With a body the size of a small child and a wingspan of up to two meters, the Blakiston's fish owl (Bubo blakistoni) is the largest owl in the world. It is also one of the rarest, shiest and least studied. But that didn't stop a team of researchers from the Wildlife Conservation Society (WCS), University of Minnesota and the Russian Academy of Sciences from trekking into the Russian Far East in the middle of winter to study these endangered birds. There they found a complex system of large owls, gigantic trees and commercially valuable salmon, all of which in many ways depend on one another. Their research, collected under the collaborative banner of the Blakiston's Fish Owl Project, was published online this month in the journal Oryx.
The researchers studied how Blakiston's fish owls nested and foraged over more than 20,000 square kilometers in Primorye, Russia, along the country's eastern coast and the Sea of Japan. Over the course of a year, they found that the owls relied on large, old-growth trees, mostly in riparian areas that bordered rivers and streams. Those old trees were the only ones big enough to house the birds, which use cavities inside the trunks to breed and nest. Many such forests in Russia are threatened by logging, but the researchers say the presence of the owls was an indication that the area they studied remains healthy.

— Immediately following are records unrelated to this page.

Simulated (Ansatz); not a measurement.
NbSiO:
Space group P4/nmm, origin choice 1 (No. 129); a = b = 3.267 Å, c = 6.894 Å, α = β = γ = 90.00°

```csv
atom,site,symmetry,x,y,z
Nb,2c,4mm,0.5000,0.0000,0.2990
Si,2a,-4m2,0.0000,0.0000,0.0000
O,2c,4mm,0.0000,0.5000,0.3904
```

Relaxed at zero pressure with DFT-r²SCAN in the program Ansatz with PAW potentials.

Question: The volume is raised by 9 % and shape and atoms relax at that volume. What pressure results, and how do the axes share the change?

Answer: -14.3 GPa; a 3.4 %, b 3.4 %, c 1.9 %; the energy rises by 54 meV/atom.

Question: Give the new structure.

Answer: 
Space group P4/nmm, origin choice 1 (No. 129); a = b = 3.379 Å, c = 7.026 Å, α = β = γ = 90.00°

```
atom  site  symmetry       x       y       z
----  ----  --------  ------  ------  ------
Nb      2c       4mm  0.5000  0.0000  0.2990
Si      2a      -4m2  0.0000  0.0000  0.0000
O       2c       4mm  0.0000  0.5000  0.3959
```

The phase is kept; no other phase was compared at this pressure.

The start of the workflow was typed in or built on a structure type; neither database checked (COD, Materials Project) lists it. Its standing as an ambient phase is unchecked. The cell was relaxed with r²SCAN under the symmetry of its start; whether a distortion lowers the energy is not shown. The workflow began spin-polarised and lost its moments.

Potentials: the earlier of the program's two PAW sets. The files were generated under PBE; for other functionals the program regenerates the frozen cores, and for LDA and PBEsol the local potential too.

The trees also have other roles: The living forest provides critical habitat for Amur tigers, Asiatic black bears and wild boars, among other endangered mammals. And when the trees die, they fall into and over rivers, leaving large woody debris that helps make the rivers more habitable for eight different species of salmon and trout, creating both fast-moving channels and slow-moving deep pools that support the fish at various stages in their life cycles. These fish, meanwhile, provide the main source of sustenance for the owls. (Cue "the circle of life" right about now.)
In a press release lead author Jonathan Slaght, of the WCS, said the presence of Blakiston's fish owls "is a clear indicator of the health of the forests, rivers and salmon populations." Slaght and his co-authors argue for greater protection for old-growth forests—specifically the riverbank areas in riparian zones—as they will help ensure the survival of the owls and the many other species that are found inside. This is especially important in the Primorye region, which used to be isolated but has now been crisscrossed with logging roads. They say protecting the forests could help to preserve salmon supplies, which in turn would support the economy.
Even if the protections are put in place, Blakiston's fish owls will continue to face other threats—such as illegal hunting and accidental deaths in traps meant for small mammals—across their range, which also includes North Korea, China and Japan. The Japanese population is probably the most endangered, with just 35 breeding pairs and a history of inbreeding, according to a paper published in 2009 in the Journal of Raptor Research. The IUCN Red List of Threatened Species estimates the Primorye population at 250 to 400 birds and the total population across the species' range at between 1,000 and 2,500 mature individuals.